Vietnam’s industrial real estate sector is expected to experience robust growth in 2025, driven by domestic economic growth factors such as foreign direct investment (FDI), infrastructure development, and an improved investment environment.

Vinh Loc 2 industrial park, Ben Luc district, the southern province of Long An. (Photo: VNA)
Vinh Loc 2 industrial park, Ben Luc district, the southern province of Long An. (Photo: VNA)

Vietnam’s industrial real estate sector is expected to experience robust growth in 2025, driven by domestic economic growth factors such as foreign direct investment (FDI), infrastructure development, and an improved investment environment.

The Ministry of Planning and Investment reports that the industrial real estate market showed signs of improvement in 2024, with increased supply. Dr. Nguyen Thi Ha, Deputy Director of the Institute of Economics and Finance at the Academy of Finance, noted that the industrial sector saw better absorption, particularly in key areas like Ho Chi Minh City, Dong Nai, and Bac Ninh.

CBRE, the global leader in real estate services, stated that industrial parks in the northern region had an average occupancy rate of 80%, while the southern region’s rate stood at 89%. The northern region absorbed over 400 hectares in 2024, driven by substantial transactions in industries such as electronics and electric vehicles.

In contrast, the southern region saw a 52% decrease in absorption, with only 265 hectares taken up compared to 2023. Major transactions in the south were concentrated in Ba Ria - Vung Tau and Long An provinces.

The rental price gap between the two main industrial regions is gradually narrowing due to significant price increases in the northern region, with competitive markets like Hai Duong and Hai Phong experiencing higher rates.

By the end of 2024, the average rental price in northern industrial parks reached $137 per square meter for the remaining lease term, marking a 4.2% year-on-year increase. In the south, the average rental price reached $175, reflecting a 1.4% rise compared to the previous year.

The warehouse and ready-built factory (RBF) segments also saw impressive growth in 2024. The RBF segment recorded its highest absorption rates in three years. The occupancy rate of RBF projects in the north reached 88%, up 1.5 percentage points from the previous year, while the south saw a 7.7 percentage point increase, reaching 89%. Both regions welcomed the highest new supply in three years, adding approximately 500,000 square meters of new space each.

Looking ahead to 2025, continued FDI inflows into Vietnam are expected to further fuel the growth of the industrial real estate sector. This growth is not only anticipated in major industrial hubs like Binh Duong and Bac Ninh but also in secondary markets such as Ba Ria - Vung Tau, Tay Ninh, and Binh Phuoc, driven by ongoing infrastructure development.

These factors lead experts to predict continued improvements in rental prices within the sector.

The government’s acceleration of key infrastructure projects is also seen as a positive factor for industrial real estate. Additionally, the approved master plans for many provinces and cities for the 2021-2030 period are expected to resolve legal procedural bottlenecks for industrial parks, supporting the sector’s continued growth.

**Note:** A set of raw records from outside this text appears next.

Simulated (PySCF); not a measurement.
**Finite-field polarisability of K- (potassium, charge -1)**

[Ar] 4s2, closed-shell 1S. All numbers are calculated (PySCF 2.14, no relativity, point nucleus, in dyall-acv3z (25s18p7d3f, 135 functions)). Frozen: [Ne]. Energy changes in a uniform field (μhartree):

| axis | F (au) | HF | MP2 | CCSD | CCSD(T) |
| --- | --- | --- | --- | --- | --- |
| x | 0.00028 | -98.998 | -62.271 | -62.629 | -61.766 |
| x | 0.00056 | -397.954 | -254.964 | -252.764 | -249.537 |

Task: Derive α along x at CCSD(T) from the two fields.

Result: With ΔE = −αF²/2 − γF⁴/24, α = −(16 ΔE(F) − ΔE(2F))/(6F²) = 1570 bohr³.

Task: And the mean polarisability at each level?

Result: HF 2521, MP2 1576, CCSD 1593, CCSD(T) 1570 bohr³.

Thomas Rooney, Senior Manager of Industrial Services at Savills Hanoi, emphasized that Vietnam is increasingly becoming a strategic destination for major tech corporations due to its advantageous geographical location within the global supply chain. The surge in investment in high-tech projects and research and development centers is driving demand for infrastructure and factory space, further fueling the growth of the industrial real estate market.

According to Savills Hanoi’s industrial real estate report, the total area of industrial land nationwide surpassed 38,200 hectares across 203 active industrial parks, representing a 5% increase from the previous year.

The establishment of a research and development center by NVIDIA, a global leader in AI and semiconductor technology, in Vietnam is expected to boost demand for high-tech zones and raise the value of industrial properties, attracting even more investment from major tech companies. This move not only enhances the quality of industrial parks but also expands opportunities for modern infrastructure development and supporting service industries.

With these ongoing advantages and the government’s continued efforts to develop the sector, industrial real estate in Vietnam is expected to remain a key area of interest for investors, particularly in the semiconductor industry. Notably, ready-built factories (RBF) and warehouses from major developers such as Frasers, Logos, and IDEC meet the stringent requirements of the semiconductor sector, offering modern infrastructure and advanced fire safety systems. Strategically located projects near international airports facilitate easy transportation and trade for investors./.